Since I’ ve had to look this up twice in the last year, I should blog about it so I’ll remember. This is the quickest solution I’ve found.
You have duplicate rows in your database. Even if you have an
AUTOINCREMENT primary key, that doesn’t necessarily prevent you from having rows with identical information.
Find a column that will uniquely identify a record. If there isn’t one column, find a combination of columns. If there isn’t a combination of columns that uniquely identify your row, you probably have database design issues.
CREATE TEMPORARY TABLE nonduplicates LIKE table_with_duplicates;
INSERT INTO nonduplicates SELECT * FROM table_with_duplicates GROUP BY unique_column;
To use a combination of columns, do:
INSERT INTO nonduplicates SELECT * FROM table_with_duplicates GROUP BY unique_column_1, unique_column_2, etc...;
If you have a very large data set, this technique is going to take a lot of time and resources. It may not even be possible due to memory constraints. In that case, here is an article on analyzing duplicate rows without using temporary tables. In essence, you
JOIN a table to itself in a subquery that matches all of your unique_columns against themselves with a
HAVING clause that checks for an
id lower or higher than the
MIN(id) depending on whether or not you want to keep the older or newer records. You could also use a timestamp field for this if there is one. This allows you much finer control over which records you keep. And in the time it will take you to understand my explanation, you could have read the (commented!) SQL code in the link above and understood it much better.
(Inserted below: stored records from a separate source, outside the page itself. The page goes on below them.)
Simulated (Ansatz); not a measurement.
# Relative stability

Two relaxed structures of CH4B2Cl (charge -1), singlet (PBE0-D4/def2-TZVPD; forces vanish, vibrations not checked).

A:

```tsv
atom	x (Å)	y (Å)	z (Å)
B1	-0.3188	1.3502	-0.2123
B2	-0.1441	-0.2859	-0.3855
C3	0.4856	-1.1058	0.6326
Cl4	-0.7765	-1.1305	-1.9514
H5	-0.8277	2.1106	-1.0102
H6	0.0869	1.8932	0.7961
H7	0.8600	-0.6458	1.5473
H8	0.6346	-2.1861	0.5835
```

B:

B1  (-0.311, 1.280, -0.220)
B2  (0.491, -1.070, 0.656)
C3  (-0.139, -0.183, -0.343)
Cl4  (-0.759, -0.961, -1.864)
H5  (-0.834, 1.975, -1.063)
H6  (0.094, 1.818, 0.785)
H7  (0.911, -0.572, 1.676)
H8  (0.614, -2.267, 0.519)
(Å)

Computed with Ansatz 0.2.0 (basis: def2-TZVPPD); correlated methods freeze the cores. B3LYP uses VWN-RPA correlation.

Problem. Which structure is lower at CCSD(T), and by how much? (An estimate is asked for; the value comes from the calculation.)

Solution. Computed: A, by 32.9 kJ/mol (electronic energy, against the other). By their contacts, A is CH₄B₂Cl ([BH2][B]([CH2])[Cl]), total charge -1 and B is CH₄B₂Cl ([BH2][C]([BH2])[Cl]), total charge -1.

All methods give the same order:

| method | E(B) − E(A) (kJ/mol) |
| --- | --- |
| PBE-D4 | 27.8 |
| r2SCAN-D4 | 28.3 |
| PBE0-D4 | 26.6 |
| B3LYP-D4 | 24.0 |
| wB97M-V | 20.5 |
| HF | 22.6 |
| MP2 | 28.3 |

Of the many languages I work in and have worked with, SQL is the most unintuitive to me. I ran across the above link while idly searching for links on SQL and set theory. I can think of functional languages in terms of mathematical functions, but I don’t have that mapping in my brain with SQL. I think it’s the syntax. It’s always felt so awkward and COBOL-ish to me. I guess I’m spoiled by Python.